SGG podcast #52: Dean Diana Hess says that disagreement is not always bad
Sport and the Growing Good supports Wisconsin's coaches by bringing research to practice. We interview leading researchers and experts to learn about coach-identified themes.
Diana Hess is the Dean of the School of Education at the University of Wisconsin-Madison and a leading expert on productive classroom discussion. As many coaches in and beyond Wisconsin are regularly challenged to lead their teams through challenging issues, Dean Hess presents a range of research-supported practical insights on listening, learning, and moving forward together. We discussed:
1. Coaching gymnastics at the YMCA and at Downers Grove High School, and the lessons she learned from coaching.
2. Her research on how middle and high school teachers can help their students discuss controversial issues.
3. Disagreement about issues is not a bad thing.
4. Distinctions between “topics” and “issues.”
5. Live controversies vs. settled topics.
6. “When students learn how to participate in discussions of controversial issues, they learn an awful lot about how to think, how to articulate their views, and how to listen to people with whom they disagree.”
7. “We want our students to learn how to talk with people they disagree with.”
8. Asking students to prepare in advance of discussions about controversial issues – but not necessarily to have a firm opinion about them.

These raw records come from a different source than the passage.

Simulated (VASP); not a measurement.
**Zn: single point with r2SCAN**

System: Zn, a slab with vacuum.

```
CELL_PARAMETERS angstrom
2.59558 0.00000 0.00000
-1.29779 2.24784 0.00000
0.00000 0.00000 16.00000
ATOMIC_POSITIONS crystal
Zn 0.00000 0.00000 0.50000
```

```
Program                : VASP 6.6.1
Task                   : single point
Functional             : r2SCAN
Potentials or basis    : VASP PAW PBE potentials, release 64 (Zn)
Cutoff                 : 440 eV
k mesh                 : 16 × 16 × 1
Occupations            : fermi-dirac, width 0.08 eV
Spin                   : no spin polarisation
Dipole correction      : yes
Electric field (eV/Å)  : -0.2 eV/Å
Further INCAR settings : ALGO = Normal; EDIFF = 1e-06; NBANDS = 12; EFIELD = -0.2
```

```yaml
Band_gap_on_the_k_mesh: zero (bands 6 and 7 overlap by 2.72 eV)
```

9. The importance of getting everyone to participate in discussions – and how to do it.
10. If you want everyone to participate, preparation is the best way to do it.
11. Sports provide us a wonderful opportunity to learn with and from others who are different from us in a number of ways.
12. “It is important that the coach sets a really high standard for how we’re going to respect one another.”
14. “What I want on my leadership team is genuine disagreement about what we should do...But at some point, we have to make a decision.”
15. “There are some times when a group makes a decision that, for whatever reason, you just can’t support. And then, you really have a hard decision to make. Do I stay with this group or not?”